By FranChoice Blog | Jul 25, 2019

franchise business plan

If you’re considering the purchase of a franchise, you’re probably exploring financing options. And an essential part of that process is the preparation of a franchise business plan. It’s likely the first thing a lender will ask you for. Take note that even if you’re not seeking outside funding, developing a plan is worthwhile. Here’s a look at what’s involved.

Readily available information and data

Preparing a franchise business plan is a lot easier than preparing a plan for an independent startup business. This is because you have easy access to much of the necessary information. During the sales process, the franchisor typically provides a great deal of verbiage you can use for the narrative sections of the plan. And you can find much of the required financial information in the earnings section of the Franchise Disclosure Document (FDD).

In addition to the typical sections in any business plan, a franchise business plan will include a section outlining the track record of and support available from the franchise company. You may include items like the franchise company’s sales brochure or FDD as attachments to your plan. This additional information can give lenders a higher degree of confidence in your likelihood of success.

5 sections of the business plan

The format of a typical business plan, whether it’s for an independent business or franchise, usually includes the following 5 sections:


This describes the business, including the products or services the business offers, the size and competitive aspect of the market, the operational approach that will be used, and the challenges and risks associated with start-up.

Management section

This section identifies and provides background information about the people in management roles. It might include their resumes or descriptions of relevant prior experience.  A franchise business plan also provides information about the franchisor’s direct support staff.

Marketing section

Here you define your target customers and how you plan to attract them to your business. This section explains the business’s competitive advantages and details marketing and advertising plans.

Pro forma financial projections

This section includes income statements, cash flow statements, and balance sheets that project the anticipated financial performance of the business. The statements should specify all material assumptions used to prepare the projections. Prepare these projections on a very conservative basis in case unexpected delays or challenges arise.

Financing needs

Even if you are self-funding the business, always prepare a section related to financing needs. This should include an analysis of all startup costs, including working capital to cover initial marketing plans and operating losses until you reach the projected break-even point. Even if you’re not borrowing from an outside source, the process of developing this section will prepare you for what’s to come in starting up the business.

You should be able to find much of the information you’ll need for the Introduction and Marketing sections on the franchisor’s website. The FDD will help you complete the Financing Needs portion of the report and, if the franchisor publishes a representation of earnings in Item 19 of the FDD, you may be well on your way to completing the Financial Projections section as well.

A helpful and worthwhile process

Some franchise companies require prospective franchisees to start and/or complete their franchise business plan prior to being approved. In any event, it’s a good idea to start thinking about your business plan early on. The process of preparing the plan is helpful in many ways. It forces you to consider options and formalize your projected course of action in the new business. You’ll typically identify questions during this process that may not have otherwise occurred to you. Contact the franchise company to get answers and make sure you have a clear understanding of the franchise prior to making a final decision to proceed.

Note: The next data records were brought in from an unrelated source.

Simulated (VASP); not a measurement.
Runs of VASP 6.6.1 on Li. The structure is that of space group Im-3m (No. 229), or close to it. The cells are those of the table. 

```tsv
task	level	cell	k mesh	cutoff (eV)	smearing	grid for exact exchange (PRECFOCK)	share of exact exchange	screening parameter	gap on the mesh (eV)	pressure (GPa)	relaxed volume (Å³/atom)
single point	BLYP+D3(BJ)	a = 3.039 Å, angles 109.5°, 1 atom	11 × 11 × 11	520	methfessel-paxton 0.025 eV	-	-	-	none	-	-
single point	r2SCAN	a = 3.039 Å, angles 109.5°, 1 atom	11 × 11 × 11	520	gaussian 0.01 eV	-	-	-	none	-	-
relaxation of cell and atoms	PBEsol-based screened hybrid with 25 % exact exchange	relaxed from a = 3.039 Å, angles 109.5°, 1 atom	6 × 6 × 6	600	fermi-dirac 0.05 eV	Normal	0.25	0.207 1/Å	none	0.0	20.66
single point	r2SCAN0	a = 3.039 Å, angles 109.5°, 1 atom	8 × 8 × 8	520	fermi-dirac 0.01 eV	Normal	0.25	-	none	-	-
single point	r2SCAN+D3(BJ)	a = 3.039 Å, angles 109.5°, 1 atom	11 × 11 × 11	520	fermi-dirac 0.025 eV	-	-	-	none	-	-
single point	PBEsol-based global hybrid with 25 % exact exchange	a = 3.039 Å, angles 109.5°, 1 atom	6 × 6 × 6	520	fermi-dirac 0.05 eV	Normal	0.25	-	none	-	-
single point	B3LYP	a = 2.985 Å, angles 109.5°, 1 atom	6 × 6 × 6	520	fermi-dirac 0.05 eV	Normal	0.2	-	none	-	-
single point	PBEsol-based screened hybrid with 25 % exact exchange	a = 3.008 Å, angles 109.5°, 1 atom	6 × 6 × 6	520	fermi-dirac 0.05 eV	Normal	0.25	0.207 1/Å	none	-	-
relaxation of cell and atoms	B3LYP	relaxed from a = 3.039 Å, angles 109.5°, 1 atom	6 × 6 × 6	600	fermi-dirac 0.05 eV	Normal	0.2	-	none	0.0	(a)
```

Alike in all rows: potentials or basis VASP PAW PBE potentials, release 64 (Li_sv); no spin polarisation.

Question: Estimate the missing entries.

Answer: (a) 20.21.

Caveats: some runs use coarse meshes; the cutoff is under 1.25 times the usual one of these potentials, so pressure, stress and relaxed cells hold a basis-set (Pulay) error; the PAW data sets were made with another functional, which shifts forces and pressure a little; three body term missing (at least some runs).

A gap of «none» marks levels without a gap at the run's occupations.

Remember to update and finalize your business plan after completing the franchisor’s initial training. After training, you’ll have a far greater understanding of aspects like operational and marketing plans for the business. Most franchisors will also provide financial data that you can use to double-check, or even replace, the Financial Projections section of your business plan. Review your entire business plan based on your new knowledge, and you’ll be as prepared as possible to get your new franchise business up and running.